Tuesday, December 28, 2010

2011 Worse for Greece than 2010

No doubt 2010 was one of the hardest years ever for Greece. However, 2011 will be worse if one looks at the official projections done by the IMF and the Greek Finance Ministry. Here are some numbers.

 Real GDP is expected to decline by 4.2% in 2010, much worse than the 2.4% it fell in 2009. For 2011, the official forecasts show a decline of another 3%. Only in 2012 will the economy grow again and even then at just 1.1%. According to the program, it will take until 2013 for Greece to reach its pre-crisis nominal GDP of €236 bn – on a real basis, longer.

Inflation in 2010 was 4.6%, also much worse than the 1.3% in 2009. In 2011, inflation will remain at high rates (2.2%), and it is not until 2012 that the inflation will be sustainably lower than the Euro area average in order to accomplish the deflation process needed to restore price competitiveness.

Unemployment was 9.4% in 2009 and it jumped to 12.2% in 2010. Unlike other parameters, unemployment is forecasted to keep growing worse in both 2011 and 2012 with rates of 14.3% and 15%, respectively. This is one area where anecdotal evidence says the forecasts may get it wrong. So many of the people I meet worry that they are on the verge of losing their jobs that my sense is unemployment may end up higher.

When it comes to state finances, there is a continuous improvement forecasted. The deficit fell from 15.4% of GDP in 2009 to 9.4% in 2010, and it is set to fall further to 7.4% in 2011 and then 6.5% in 2012. At that point, spending and revenues will be aligned, with the deficit being driven by interest payments.

The primary deficit (the deficit excluding interest payments) will fall from -3.3% in 2010 to -0.8% in 2011. In 2012, Greece is expected to return to primary surpluses, so it will then start to pay down its debt. In 2012 is also the point when default / restructuring starts to make economic sense given that Greece would be able to lower taxes and/or increase spending if it did not have to pay as much to service its debt.

As for the debt itself, it is expected to go from 127% of GDP in 2009 to 141% in 2010 and 152% in 2011. By 2012, debt is expected to have peaked at 158% although it does not start to decline until 2014 (see also here).

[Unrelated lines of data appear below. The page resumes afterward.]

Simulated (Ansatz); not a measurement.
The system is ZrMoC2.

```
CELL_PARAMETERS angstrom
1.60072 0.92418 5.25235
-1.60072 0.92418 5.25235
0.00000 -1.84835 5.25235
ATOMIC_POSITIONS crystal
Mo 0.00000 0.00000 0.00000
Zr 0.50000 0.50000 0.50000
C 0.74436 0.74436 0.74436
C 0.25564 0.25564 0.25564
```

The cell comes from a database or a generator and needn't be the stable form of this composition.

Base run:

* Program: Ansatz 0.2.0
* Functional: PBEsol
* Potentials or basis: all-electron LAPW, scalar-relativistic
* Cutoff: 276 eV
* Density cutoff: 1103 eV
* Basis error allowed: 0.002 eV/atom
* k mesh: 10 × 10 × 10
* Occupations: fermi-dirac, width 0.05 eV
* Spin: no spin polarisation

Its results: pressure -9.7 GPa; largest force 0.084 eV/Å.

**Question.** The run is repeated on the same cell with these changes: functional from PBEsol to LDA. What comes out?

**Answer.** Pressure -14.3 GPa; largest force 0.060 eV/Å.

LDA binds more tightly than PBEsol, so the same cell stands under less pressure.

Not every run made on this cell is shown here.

These numbers show that sadly Greece has yet to hit bottom, at least insofar as most of the real economy indicators are concerned (GDP, inflation, unemployment). So the patience required by the Greek public and the resolve required by the Greek state – these will only need to grow in the year to come.

1 comment:

  1. Most of protests are Staged and very well Orchestrated, they pretend fighting but do not hurt each other. This is worth it to get hundreds of billions from EU. Greeks are very smart; the deception started with the Trojan Horse and is going on with very well orchestrated “PROTESTS”. If you want Greece to be paid off, for the Enormous Army, Universal Free Health Care, Lucrative Pensions, and Taxes that they never Pay, then you pay them by yourself, PAY THEM OFF, BY YOUR OWN POCKET.